Solved: Re: Making a new dataset (with new columns) with data from two existin...

jimmychoi · Posted 01-06-2019 09:27 AM

Hi, this is kinda tricky merge problem....

with the dataset below, which is a partnership data of two firms (e.g M&A)

what i'm trying to figure out is,

First, find the number of industry of the each firms are involved in

Second, find the number of COMMON industry of the firms.

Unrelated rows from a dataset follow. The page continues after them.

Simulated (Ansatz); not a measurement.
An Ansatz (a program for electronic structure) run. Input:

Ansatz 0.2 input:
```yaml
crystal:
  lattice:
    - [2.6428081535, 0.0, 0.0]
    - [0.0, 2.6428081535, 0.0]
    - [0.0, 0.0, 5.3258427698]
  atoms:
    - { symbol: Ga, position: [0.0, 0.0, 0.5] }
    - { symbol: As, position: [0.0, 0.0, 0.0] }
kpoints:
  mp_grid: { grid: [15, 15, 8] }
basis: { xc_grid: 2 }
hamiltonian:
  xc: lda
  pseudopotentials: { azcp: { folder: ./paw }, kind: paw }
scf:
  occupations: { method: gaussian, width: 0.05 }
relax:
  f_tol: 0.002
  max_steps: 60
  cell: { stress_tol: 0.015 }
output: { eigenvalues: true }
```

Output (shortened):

Third, find the total number of industry both firms are involved in

<Firm partnership data>

Firm1	Firm2
Inkel	AND
Inkel	SanSumg
Sansumg	Appie

Firms' business area are stored in a different dataset, as below:

<Firm Business area>

Firm_Name	Industry
Inkel	Semiconductor
Inkel	Cellphone
Inkel	PC
AND	Semiconductor
Sansumg	Semiconductor
Sansumg	Cellphone
Sansumg	Appliances
Sansumg	PC
Appie	Cellphone
Appie	Car

Thus, with these datasets, desired output, which would be a modified version of the first dataset, would be like this:

Firm1	Firm2	Firm1_NumOfIND	Firm2_NumOfIND	NumOfCommonIND	NumOfTotalIND
Inkel	AND	3	1	1	3
Inkel	SanSumg	3	4	3	4
Sansumg	Appie	4	2	1	5

Is this even possible?

ErikLund_Jensen · Posted 01-06-2019 12:24 PM

Hi Jimmychoi

It is possible, and it can be done in several ways. In order not to complicate things I have made a simple build-up of the result table by using a lot of SQL steps. The code could be refined and made much shorter by using transpose and macro processing, but it would be more difficult to see what is going on.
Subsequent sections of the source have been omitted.